In the words of James Baldwin, “The sexual question and the racial question have always been entwined” and it is crucial to amplify Black, LGBTQ+ voices — and not just during this Pride Month. Here are some intersectional books and plays to read to continue to be an anti-racist, LGBTQ+ ally. The links will lead you to a black-owned bookstore where you can purchase them!

Girl, Woman, Other by Bernadine Evaristo

Winner of the 2019 Booker Prize, Evaristo’s groundbreaking work explores the different lives of Black, British, LGBTQ+ women, their friends, families and lovers. A definite must-read for all of us during the Black Lives Matter movement. 

The Color Purple by Alice Walker

A monumental novel for its time and winner of the Pulitzer Prize in 1983, The Color Purple has gone down in history for its forward-thinking themes and its female relationships. If you’re a fan of the smash-hit musical, then read of the novel that inspired it. 

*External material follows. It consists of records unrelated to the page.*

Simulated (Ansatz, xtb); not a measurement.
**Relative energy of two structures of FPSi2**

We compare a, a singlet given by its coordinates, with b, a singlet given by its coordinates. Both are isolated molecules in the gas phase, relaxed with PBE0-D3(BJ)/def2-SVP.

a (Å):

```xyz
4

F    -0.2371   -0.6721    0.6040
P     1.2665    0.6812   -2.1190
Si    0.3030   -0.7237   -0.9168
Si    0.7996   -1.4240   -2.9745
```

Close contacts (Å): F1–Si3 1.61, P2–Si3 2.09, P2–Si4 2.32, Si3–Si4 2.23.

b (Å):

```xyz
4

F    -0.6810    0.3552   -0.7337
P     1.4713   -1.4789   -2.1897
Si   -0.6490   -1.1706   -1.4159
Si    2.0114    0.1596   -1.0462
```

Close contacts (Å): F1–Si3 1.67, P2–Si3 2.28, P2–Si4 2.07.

Choir Boy by Tarell Alvin McCraney

McCraney, the Academy Award-winning screenwriter behind Moonlight, is also the mastermind behind this Tony-nominated play. Choir Boy is a coming-of-age story which follows a group of black students at Charles R. Drew Prep School for boys as they explore their sexual identities. Because it’s a play with music, we definitely encourage you to give the cast recording a listen after you read. 

Giovanni’s Room by James Baldwin

Baldwin’s mid-century novel was so radical for its time; his publisher said he should burn it so as not to alienate the Black audience he acquired with his hit novel Go Tell It on A Mountain. Baldwin, a gay, Black author, grapples with homosexuality, bisexuality, and masculinity in this groundbreaking work.

Zami: A New Spelling of My Name by Audre Lorde

Lorde created a new genre in writing this work, which she named a “biomythography” which combines history, biography, and myth. Lorde’s coming-of-age story recalls the powerful female forces in her life and her sexual discovery through relationships. 

No Ashes in the Fire by Darnell L. Moore

When Moore was 14 years old, boys from his neighborhood cornered him, harassed him for being gay, poured gasoline on him, and attempted to set him on fire. Moore’s autobiography reflects on the three decades that transpired since, and how the terrified teenager became an award-winning writer and a leader in the Black Lives Matter movement. 

Bad Feminist by Roxane Gay

If you haven’t read this brilliant collection of essays by Roxane Gay, you’re only six years behind the times, but it’s not too late. Gay, who identifies as bisexual, reminisces on her evolution as a Black woman, and lends her critical eye to the ways that the culture we consume defines us in this New York Times bestseller.

Black on Both Sides: A Racial History of Trans Identity by C. Reily Snorton

For readers looking for a fascinating scholarly work, this thorough investigation into the intersections between race and trans identity from the mid-nineteenth century to present day is a don’t-miss read.

Real Life by Brandon Taylor

In this novel, a Queer, Black young man from Alabama starts college in a Midwestern university town, hoping to escape to a more accepting life but finding himself in a white, heteronormative academic space.

What Doesn’t Kill You Makes You Blacker by Damon Young

In this 16-essay memoir, Young describes in hilarious yet poignant detail just how exhausting it is to be black in America, and how his angst was exacerbated as he questioned his sexuality. His journey explores everything from “How should I react here, as a professional black person?” and “Will this white person’s potato salad kill me?” to the devastating realization that his mother may be alive today if she were white.